The Story, Chp. 5 “New Commands and a New Covenant”

February 12, 2017

The Story, Chp. 5 “New Commands and a New Covenant”

Exodus 19-40

Exodus 29:38-46, John 1:6-16


Intro:  Do you remember how God’s relationship with humanity started out?  He walked with Adam and Eve in the garden.  Intimate companions sharing life together.  And then came sin and the relationship was broken.  Since that time God has been at work to reconcile us with himself.


Chapter 5 of the The Story covers chapters 19-40 of Exodus and spans just one year in the life of God’s people.  The Israelites have been delivered from Egypt and find themselves as nomads as they had been before they came into Egypt, 400 years prior.  


Although the covenant of circumcision set the Israelites apart physically and marked them as belonging to the God of Abraham, Isaac and Jacob, living in the midst of a society that had many gods and even saw Pharaoh as a god, it would have been difficult to hang on to faith and practice of a people who had been set apart.  They were used to and comfortable with all the sacrifices to other gods and they had not yet been given a lot more instruction on how to be, how to live as the people of “I Am”. 


So here they are, rescued from Pharaoh and slavery but wandering in the desert.  They are like a baby just birthed and needing to grow up into who they have been called by God to be.  Here in the desert, God is shaping and molding them and calling them to be His people of a new covenant, but as we shall see, old habits die hard. 


It is important to bear in mind that God is constantly at work to reconcile his people to himself.  Listen to God’s desire in Exodus 29:38-46 as he expressed it to Moses as he explained the daily sacrifice to be made in order for this fellowship to occur . . . 

42 “For the generations to come this burnt offering is to be made regularly at the entrance to the tent of meeting, before the Lord. There I will meet you and speak to you; 43 there also I will meet with the Israelites, and the place will be consecrated by my glory.
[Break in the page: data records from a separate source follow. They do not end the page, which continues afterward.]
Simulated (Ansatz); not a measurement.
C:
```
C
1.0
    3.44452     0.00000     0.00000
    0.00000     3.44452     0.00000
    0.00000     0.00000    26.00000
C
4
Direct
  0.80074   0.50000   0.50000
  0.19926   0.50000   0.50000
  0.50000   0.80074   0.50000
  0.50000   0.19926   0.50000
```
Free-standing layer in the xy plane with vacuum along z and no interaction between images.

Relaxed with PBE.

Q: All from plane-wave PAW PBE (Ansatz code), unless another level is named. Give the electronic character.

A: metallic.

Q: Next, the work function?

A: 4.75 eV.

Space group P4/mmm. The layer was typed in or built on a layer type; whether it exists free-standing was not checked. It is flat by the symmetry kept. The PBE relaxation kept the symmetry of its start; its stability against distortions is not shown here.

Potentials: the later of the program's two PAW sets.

44 “So I will consecrate the tent of meeting and the altar and will consecrate Aaron and his sons to serve me as priests. 45 Then I will dwell among the Israelites and be their God. 46 They will know that I am the Lord their God, who brought them out of Egypt so that I might dwell among them. I am the Lord their God.


So God has prepared to give the nation of Israel all that it needs to be in a right relationship with him: a New Covenant, rules to live by, a place to worship.  A way for God to be known by the people and for them to know their God.


It has been said by psychologists in a variety of ways that one of our core human needs is to be known.  Gregg Henriques is quoted in Psychology Today as describing it this way:

. . . being “known” means that the individual is able to share their full experiences, private thoughts, and public image with important others.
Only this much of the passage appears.